Paul Howarth, director at recruitment company Howarth Morris, said: “The feedback we are getting from our clients across Liverpool and Merseyside is pretty consistent.

“They wish to see the Chancellor continue with his efforts to maintain fiscal stewardship of the economy to ensure interest rates are kept under control.

“But a strong message, particularly from the SME business community, is a desire to see the government invest in business.”

Laura Chalkey, employment law specialist at Maxwell Hodge in Liverpool, said: “The stand out development in the Budget is the government’s announcement of changes in unfair dismissal procedure.

“Mr Osborne will double to two years the amount of time someone must be employed before they can pursue an unfair dismissal claim.

“There is also a proposal that an employee will have to pay a fee of £150 to £250 for bringing an Employment Tribunal claim as well as further minimum charge of £1,000 to proceed to hearing.

“The government claims this approach will give businesses, particularly smaller firms, increased security and the confidence to hire new staff. Out concern is it will erode workers’ rights and have an effect on staff retention.”

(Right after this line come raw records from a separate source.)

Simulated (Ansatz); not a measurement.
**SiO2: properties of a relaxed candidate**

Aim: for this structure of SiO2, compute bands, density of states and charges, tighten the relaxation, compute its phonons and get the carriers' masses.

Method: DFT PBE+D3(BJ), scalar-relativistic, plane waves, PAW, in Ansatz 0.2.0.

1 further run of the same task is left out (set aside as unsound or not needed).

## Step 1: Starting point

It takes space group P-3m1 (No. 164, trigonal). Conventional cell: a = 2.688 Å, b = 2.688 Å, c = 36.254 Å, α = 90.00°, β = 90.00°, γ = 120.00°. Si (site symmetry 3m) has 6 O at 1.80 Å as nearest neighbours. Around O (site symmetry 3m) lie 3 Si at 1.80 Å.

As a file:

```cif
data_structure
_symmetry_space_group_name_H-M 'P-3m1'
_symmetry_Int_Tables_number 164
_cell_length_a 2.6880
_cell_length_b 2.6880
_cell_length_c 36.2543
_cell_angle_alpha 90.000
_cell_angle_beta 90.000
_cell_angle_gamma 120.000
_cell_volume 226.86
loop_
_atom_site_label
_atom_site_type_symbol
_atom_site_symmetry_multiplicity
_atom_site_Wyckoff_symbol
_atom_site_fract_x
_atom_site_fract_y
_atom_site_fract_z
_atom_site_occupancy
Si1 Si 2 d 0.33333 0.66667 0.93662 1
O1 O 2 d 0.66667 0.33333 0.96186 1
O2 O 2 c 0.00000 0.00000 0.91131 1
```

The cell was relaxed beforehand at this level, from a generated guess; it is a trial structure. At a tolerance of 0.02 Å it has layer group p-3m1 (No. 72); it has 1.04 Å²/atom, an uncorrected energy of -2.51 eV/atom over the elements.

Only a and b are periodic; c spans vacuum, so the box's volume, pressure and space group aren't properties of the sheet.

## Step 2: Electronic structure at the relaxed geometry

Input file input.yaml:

Paul Hyland, tax partner at DSG chartered accountants in Liverpool, said: “While Merseyside has fared quite well in the last 12 months with some exciting developments on the horizon, what we need to see is tangible evidence that future innovation, growth and regeneration can be supported through measures in this year’s budget.

“Investment in solid infrastructure and support for exports would pave the way for Liverpool to continue its renaissance.

“If this is combined with a radical attempt to remove some of the red tape surrounding growth, Liverpool would begin to see some real benefit.”